Lack of social security, exploitation at work and lack of government assistance are the main problems faced by female domestic workers in the city, the report stated.

Written by Ardhra Nair | Pune | Published: May 5, 2015 2:23:54 am
Many women surveyed spent most of their income on children’s education. Many women surveyed spent most of their income on children’s education.

♦Almost 50 per cent of female domestic workers illiterate…
♦41 per cent of domestic workers send their children to private schools…
♦ Average monthly income of a family of a female domestic worker is Rs 7,772
♦13 per cent of female domestic workers spent upto Rs 5000 on their wards’ education….

These  are findings of a study by Prashant Bansode and Sunil Bhosale of the Gokhale Institute of Politics and Economics, submitted last month to the Indian Council of Social Science Research.

Their ‘Female Domestic Workers and Socio-Economic Inclusion’ includes survey of  731 households from Pune Municipal Corporation areas and 291 from Pimpri-Chinchwad Municipal Corporation limits.

Bansode says awareness about labour laws was poor amongst domestic workers surveyed. They were keen on educating their children. “A bright spot in the survey was children’s education. It was revealed that 59 per cent of the children enrolled attended municipal schools and 41 per cent attended private schools. Of those enrolled, 15 per cent studied in English medium schools and 85 per cent in Marathi medium schools. Many domestic workers have enrolled their children in private schools,” said Bansode.

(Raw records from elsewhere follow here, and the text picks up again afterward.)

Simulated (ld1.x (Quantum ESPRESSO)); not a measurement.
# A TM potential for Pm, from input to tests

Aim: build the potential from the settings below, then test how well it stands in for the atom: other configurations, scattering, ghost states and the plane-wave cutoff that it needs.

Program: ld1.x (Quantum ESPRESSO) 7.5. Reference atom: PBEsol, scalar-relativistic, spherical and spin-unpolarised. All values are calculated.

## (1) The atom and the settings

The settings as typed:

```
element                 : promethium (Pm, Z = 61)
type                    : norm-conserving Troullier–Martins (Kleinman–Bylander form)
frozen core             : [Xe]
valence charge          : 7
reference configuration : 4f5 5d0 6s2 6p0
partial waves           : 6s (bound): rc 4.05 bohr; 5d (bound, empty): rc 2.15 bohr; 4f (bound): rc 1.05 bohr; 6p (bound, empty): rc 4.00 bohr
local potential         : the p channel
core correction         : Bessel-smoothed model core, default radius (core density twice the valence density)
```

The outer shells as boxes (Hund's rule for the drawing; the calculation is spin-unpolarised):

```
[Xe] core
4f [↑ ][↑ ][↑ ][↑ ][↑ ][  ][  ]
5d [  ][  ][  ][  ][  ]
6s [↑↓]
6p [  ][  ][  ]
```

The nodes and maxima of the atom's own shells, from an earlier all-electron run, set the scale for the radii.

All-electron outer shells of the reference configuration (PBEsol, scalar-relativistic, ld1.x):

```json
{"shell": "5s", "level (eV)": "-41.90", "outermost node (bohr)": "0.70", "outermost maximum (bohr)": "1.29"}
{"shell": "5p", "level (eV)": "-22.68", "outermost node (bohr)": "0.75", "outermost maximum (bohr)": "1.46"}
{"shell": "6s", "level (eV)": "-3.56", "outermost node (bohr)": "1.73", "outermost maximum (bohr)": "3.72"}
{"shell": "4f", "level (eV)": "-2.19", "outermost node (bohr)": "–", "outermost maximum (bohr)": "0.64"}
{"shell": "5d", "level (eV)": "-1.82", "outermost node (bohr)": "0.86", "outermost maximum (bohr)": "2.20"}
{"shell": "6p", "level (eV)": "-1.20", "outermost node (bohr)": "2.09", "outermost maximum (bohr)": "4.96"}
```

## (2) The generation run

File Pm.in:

“While reasons for women getting into domestic work are many, about 3.5 per cent of the surveyed domestic workers came into this profession for their children’s education. From the survey it was also found that 15 per cent of them spent more money on their children’s education,” said Bansode.

Lack of social security, exploitation at work, a patriarchal set-up that refuses to identify their work and lack of government assistance are the main problems faced by female domestic workers in the city, the report stated. While increase in marginalised female workers—from 2001 to 2011—in Pune city is around 50 per cent, Pimpri-Chinchwad area showed an increase by over 100 per cent, says the report.

“The total marginalised workers in 2001 was 53,859 in PMC and 22,461 in PCMC area. It increased to 73,765 in PMC and 46,969 in PCMC area. This means there was 36.96 per cent increase of marginal workers in PMC area and 109.11 per cent in PCMC area. Marginalised women workers in PMC area was 20,929 and increased by 58.13 per cent in 2011 to 33,096. In PCMC, the count was 7624 and it increased by 15,352, a 101.36 per cent rise,” said Bansode.

The main problem, said Bansode, is getting recognition of domestic work as genuine work. “The patriarchal notion conceives domestic work as an extension of women’s work as housemaids. They are underpaid and their work is not considered work at all. It is undervalued because those performing such work belong to poor, migrant and lower caste women. There are no rules regarding their work, and they can be fired easily. This creates fear of losing jobs and hence they hardly ever protest against abuse. This is dangerous and makes domestic workers one of the most exploited segments in the unorganised labour force,” said Bansode.

The report recommends health cards from PHCs for check-ups and treatment, standardisation of wages, weekly paid holidays, pension etc. “There should be some regulation on dismissal and committees at the local level to hear dismissal cases. A committee at each ward office in cities should be constituted to look into physical and psychological abuse of domestic workers. Awareness campaigns are needed to register domestic workers under the Female Domestic Workers Welfare Board, Maharashtra,” added Bansode.